From Transition from College to Bands
As befits “The Lost Year”, I don’t remember how I ended up at Medway Forest. Probably I was picked up on Alpine Road by Jim Poston while I was hitchhiking to the Anonymous Artists.
In 1966 I was 22 years old. Chuck and Danny, who seemed slightly younger, also lived in this little compound in the woods off Alpine Road. Danny Wai had been a bass player in a band in San Diego. Somehow after I lived there a while Warren Phillips tracked me down and communicated (I don’t remember how) that he wanted me to be the drummer in his new band in San Francisco. He said he didn’t have a bass player so I told him about Danny, Warren said bring him along, we’ll see if it works out. Next stop was San Francisco and the formation of Mount Rushmore. The transition from college to bands was almost complete.
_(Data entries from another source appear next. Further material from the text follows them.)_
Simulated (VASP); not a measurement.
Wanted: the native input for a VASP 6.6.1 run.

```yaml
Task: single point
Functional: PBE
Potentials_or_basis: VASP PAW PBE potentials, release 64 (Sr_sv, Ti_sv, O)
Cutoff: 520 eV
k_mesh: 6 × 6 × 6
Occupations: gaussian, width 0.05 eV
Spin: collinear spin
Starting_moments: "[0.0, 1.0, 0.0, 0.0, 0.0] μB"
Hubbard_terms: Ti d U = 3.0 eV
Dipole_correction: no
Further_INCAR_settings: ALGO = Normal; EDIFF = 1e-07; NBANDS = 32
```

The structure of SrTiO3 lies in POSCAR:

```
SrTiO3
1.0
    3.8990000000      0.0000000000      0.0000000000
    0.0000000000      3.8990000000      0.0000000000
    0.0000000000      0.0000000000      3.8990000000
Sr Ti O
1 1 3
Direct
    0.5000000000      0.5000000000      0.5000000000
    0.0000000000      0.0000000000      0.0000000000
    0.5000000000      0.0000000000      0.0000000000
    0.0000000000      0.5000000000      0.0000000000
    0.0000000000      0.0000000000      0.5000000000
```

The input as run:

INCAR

Here’s what I wrote about Medway Forest in 1976 in the Altered States of Consciousness section of my Antioch Portfolio. It was notated there as trips 10, 11, and 12.
10. Medway Forest – La Honda (1965)
P/R: Down the road from the Anonymous Artists was another commune called the Medway Forest. The renter of this property, Jim Poston, had been taking LSD and experiencing very primitive states. He had changed his name to Jwab. I spent a trip out in the woods with him and his wife and son. At that time I was reading Meher Baba and I can remember at one point hugging a tree and crying to be heard by Baba. At another point I was lying on my back looking up through the trees and listening to a stereo Jwab had imported into the woods.
S/K: I began to explore the communal aspects of stoned consciousness, sitting all day with a family in the woods, exploring each other’s fantasies.
11. Medway Beach Outing (1966)
P/R: Some of us who were living at Medway took some LSD and went to the beach. The day consisted of looking in awe at the patterns in the rocks and trying to negotiate our way to and from the beach. We laughed a lot.
S/K: I began to experience the sense of travelling communally while stoned. The given was the sense of awe and wonder at everything presented. The learning was that we could navigate almost as well as in normal consciousness, or at least well enough to get ourselves to the beach and back.
12. Medway DMT day (1966)
P/R: One afternoon at Medway, Pat and Donna, who had a separate little cottage, invited me in to have some DMT with them. They had a round table hanging from the ceiling. We all sat around the table, took a puff of DMT, and spun the table slowly. Whatever item on the table ended up at your position became your whole universe for about ten or fifteen minutes. I remember spending that time with a page from the Bible, although I can’t remember the passage. Later than evening I borrowed their copy of Tim Leary’s record, “Turn On, Tune In, Drop Out,” and listened to it.
S/K: I learned from Leary’s record that there was a more or less coherent social theory that went along with what we were doing.
Trip 13 must also have happened when I was living at Medway. I was only involved with the Manbeavil Sneak Music Band for a short while. During that time we went to the Avalon Ballroom to see the Steve Miller Blues Band. Miller didn’t form his band until October 1966, and first played the Avalon in December 1966 and January 1967. Since I went directly to Mount Rushmore from Medway Forest, and Mount Rushmore started in March 1967, I think I was hitchhiking to Santa Cruz to visit the MSMB while living at Medway.
13. Hitchhiking: Palo Alto to Santa Cruz (1966)
P/R: I was still wanting to do something creative with all this energy and hitchhiked down to Santa Cruz to see some friends who had a blues band and were looking for a drummer. The experience of being on the road alone was pretty scary. I was lucky that the officer who stopped me at the off-ramp in Santa Cruz didn’t hassle me any more about the blue work shirt I was wearing and which make him think I had escaped from an honor farm or something. I remember walking down the road writing angry comments about the people who wouldn’t give me a ride on the back page of my copy of Perls’s “Ego, Hunger, and Aggression.”
S/K: I learned that a lot of the credit for navigating while stoned went to my partners and it was very difficult for me to do it alone.